Though not a proof, the above equalities are very suggestive.

Moreover, these equalities explain why the three components of $\langle\psi|\vec{\sigma}|\psi\rangle$ correspond to the three components of $\phi(|\psi\rangle)$. For example, $|+\rangle$ and $|-\rangle$ are eigenvectors of $\sigma_x$, so $\phi$ maps them to vectors that are fixed by the corresponding 3D rotation of $\mathbb{R}^3$.

Proof in the general case

You have almost obtained the proof in the general case when you switched from representing an arbitrary quantum state as $|\psi\rangle=(a + bi, c + di)^T$ to representing it as $|\psi\rangle=(\cos\frac{\theta}{2}, e^{i\phi}\sin\frac{\theta}{2})$ and calculated that

$$ \begin{align} \phi(|\psi\rangle) &= \phi\left(\begin{pmatrix}\cos\frac{\theta}{2} \\ e^{i\phi}\sin\frac{\theta}{2}\end{pmatrix}\right) \\ & =\begin{pmatrix} 2 \cos\frac{\theta}{2} \sin\frac{\theta}{2} \cos\phi \\ 2 \cos\frac{\theta}{2} \sin\frac{\theta}{2} \sin\phi\\ \cos^2\frac{\theta}{2} - \sin^2\frac{\theta}{2} \cos^2\phi - \sin^2\frac{\theta}{2} \sin^2\phi \end{pmatrix} \\ &= \begin{pmatrix} \sin\theta\cos\phi \\ \sin\theta\sin\phi \\ \cos\theta \end{pmatrix}. \end{align} $$

Now the only missing step is to notice that the last result is the point on the unit sphere in $\mathbb{R}^3$ with azimutal angle $\phi$ and polar angle $\frac{\theta}{2}$, exactly as on the Bloch sphere.

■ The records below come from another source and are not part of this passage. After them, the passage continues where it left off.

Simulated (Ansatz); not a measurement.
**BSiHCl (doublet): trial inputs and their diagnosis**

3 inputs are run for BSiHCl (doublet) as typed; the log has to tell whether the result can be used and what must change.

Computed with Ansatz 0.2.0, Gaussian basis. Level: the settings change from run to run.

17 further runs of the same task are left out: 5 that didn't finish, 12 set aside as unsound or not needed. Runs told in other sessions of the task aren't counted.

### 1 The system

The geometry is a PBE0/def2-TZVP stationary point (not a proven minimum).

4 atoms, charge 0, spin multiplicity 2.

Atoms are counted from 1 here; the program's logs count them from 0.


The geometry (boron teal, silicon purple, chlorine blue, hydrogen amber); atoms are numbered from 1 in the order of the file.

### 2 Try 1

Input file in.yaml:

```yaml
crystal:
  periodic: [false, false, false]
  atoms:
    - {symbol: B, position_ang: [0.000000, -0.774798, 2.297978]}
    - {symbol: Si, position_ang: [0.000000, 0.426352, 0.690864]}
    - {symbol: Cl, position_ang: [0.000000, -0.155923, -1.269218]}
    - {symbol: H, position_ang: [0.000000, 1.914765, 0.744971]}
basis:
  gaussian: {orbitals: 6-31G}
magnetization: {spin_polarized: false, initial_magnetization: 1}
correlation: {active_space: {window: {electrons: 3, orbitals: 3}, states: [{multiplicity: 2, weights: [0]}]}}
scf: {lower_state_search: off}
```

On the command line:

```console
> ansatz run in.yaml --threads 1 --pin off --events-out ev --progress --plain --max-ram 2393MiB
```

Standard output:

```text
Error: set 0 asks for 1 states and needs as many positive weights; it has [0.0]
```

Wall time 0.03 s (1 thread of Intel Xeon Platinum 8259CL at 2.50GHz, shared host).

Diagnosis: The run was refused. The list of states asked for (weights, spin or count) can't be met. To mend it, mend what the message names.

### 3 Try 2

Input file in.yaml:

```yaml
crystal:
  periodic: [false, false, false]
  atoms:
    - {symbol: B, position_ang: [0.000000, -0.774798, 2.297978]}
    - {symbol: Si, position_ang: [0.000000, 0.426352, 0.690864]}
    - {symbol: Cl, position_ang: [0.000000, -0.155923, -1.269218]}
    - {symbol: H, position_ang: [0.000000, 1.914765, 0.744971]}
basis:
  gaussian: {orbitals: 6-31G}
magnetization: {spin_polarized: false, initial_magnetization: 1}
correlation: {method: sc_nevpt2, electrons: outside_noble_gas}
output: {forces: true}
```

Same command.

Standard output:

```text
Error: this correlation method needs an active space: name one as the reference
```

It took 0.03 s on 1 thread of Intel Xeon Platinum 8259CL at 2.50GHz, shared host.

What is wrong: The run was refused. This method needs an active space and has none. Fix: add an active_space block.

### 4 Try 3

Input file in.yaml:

Relationship to the Lie group homomorphism $SU(2)\to SO(3)$

A key property of the Bloch sphere is that for any unitary $U \in SU(2)$ and any state $|\psi\rangle \in \mathcal{H}$, the 3-vector $\phi(U|\psi\rangle)$ can be obtained from the 3-vector $\phi(|\psi\rangle)$ by rotating the latter using $\Phi(U)\in SO(3)$ where $\Phi: SU(2) \to SO(3)$ denotes the Lie group homomorphism that maps single-qubit unitaries in $SU(2)$ to 3D rotations in $SO(3)$.

This fact can be expressed as

$$ \phi(U|\psi\rangle) = \Phi(U)\phi(|\psi\rangle)\tag2 $$

or by saying that the following diagram

$$ \begin{array}{ccccc} &\mathcal{H} & \xrightarrow{\phi} & S^2 & \\ U&\Bigg\downarrow & & \Bigg\downarrow & \Phi(U) \\ &\mathcal{H} & \xrightarrow[\phi]{} & S^2 & \\ \end{array} $$

commutes for every $U\in SU(2)$. The proof of $(2)$ is a straightforward, but somewhat lengthy calculation.